More than 12% of Bulgarians of working age live in another EU country – Eurostat

About 12.5 per cent of Bulgarians of working age – defined as 20 to 64 – were living in another EU member state in 2017, EU statistics agency Eurostat said on May 28.

This is an increase of eight percentage points since 2007, when the percentage was 4.5 per cent of Bulgarians.

Eurostat said that 3.8 per cent of EU citizens of working age (20-64) were residing in another member state than that of their citizenship in 2017. This share has increased from 2.5 per cent ten years ago.

The situation varies among EU countries, ranging from one per cent for working age citizens of Germany to 19.7 per cent for citizens of Romania.

Tertiary graduates are generally more mobile than the rest of the population. 32.4 per cent of mobile EU citizens have tertiary education, while the share for the entire EU population is 30.1 per cent.

The employment rate of mobile EU citizens is also higher than that of the entire population: 76.1 per cent, compared with the total EU employment rate of 72.1 per cent, Eurostat said.

The free movement of workers is a fundamental principle of the Treaty on the Functioning of the European Union.

EU citizens are entitled to look for a job in another EU country, work there without a work permit, live there and enjoy equal treatment with nationals in access to employment, working conditions and all other social and tax advantages.

In 2017, Romanian nationals of working age (20-64) residing abroad within the EU accounted for about a fifth (19.7 per cent) of their co-nationals residing in Romania.

The next largest shares were recorded by Lithuania (15.0 per cent), Croatia (14.0 per cent), Portugal (13.9 per cent), Latvia (12.9 per cent) and Bulgaria (12.5 per cent).

The EU member states with the smallest share of mobile nationals (out of the total-country population) are Germany (one per cent), the United Kingdom (1.1 per cent), Sweden and France (both 1.3 per cent).

Compared with 2007, the share of Romanian nationals living in another member state has increased by 12.3 pp. Latvia (10.0 pp.), Lithuania (9.5 pp.) and Bulgaria (8.0 pp.) also registered a significant increase.

At the opposite end of the scale, the share of Cypriot nationals residing abroad decreased from 7.1 per cent in 2007 to 3.9 per cent in 2017.

For most EU countries, a higher share of working age nationals abroad have tertiary education than the home population. This is in particular the case for France (62.5 per cent of the French living in another EU member state have tertiary education, compared with 34.6 per cent for the resident population of France) and Germany (54.5 per cent and 26.7 per cent respectively) where the difference reaches 28 pp.
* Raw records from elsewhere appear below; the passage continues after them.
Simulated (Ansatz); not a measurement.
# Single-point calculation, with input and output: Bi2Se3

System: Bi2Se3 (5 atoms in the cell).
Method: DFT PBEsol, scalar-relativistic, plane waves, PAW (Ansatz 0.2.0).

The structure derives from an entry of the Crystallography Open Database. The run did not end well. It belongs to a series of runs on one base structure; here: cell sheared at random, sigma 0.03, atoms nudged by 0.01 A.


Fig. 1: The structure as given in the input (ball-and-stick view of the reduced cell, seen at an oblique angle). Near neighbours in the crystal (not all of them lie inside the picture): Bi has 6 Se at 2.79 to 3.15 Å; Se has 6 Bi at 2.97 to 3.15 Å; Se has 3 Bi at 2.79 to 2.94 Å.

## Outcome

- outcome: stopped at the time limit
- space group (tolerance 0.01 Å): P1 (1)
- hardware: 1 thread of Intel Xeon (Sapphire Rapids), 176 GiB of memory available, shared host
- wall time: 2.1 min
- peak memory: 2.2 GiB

In six Member States, however, it is the home population that has a higher share of tertiary education graduates: Bulgaria, Croatia, Portugal and the three Baltic countries Latvia, Estonia and Lithuania.

On the EU level, the share of people with tertiary education for working age citizens living outside their member state exceeds the tertiary education share of the resident population by 2.3 pp, Eurostat said.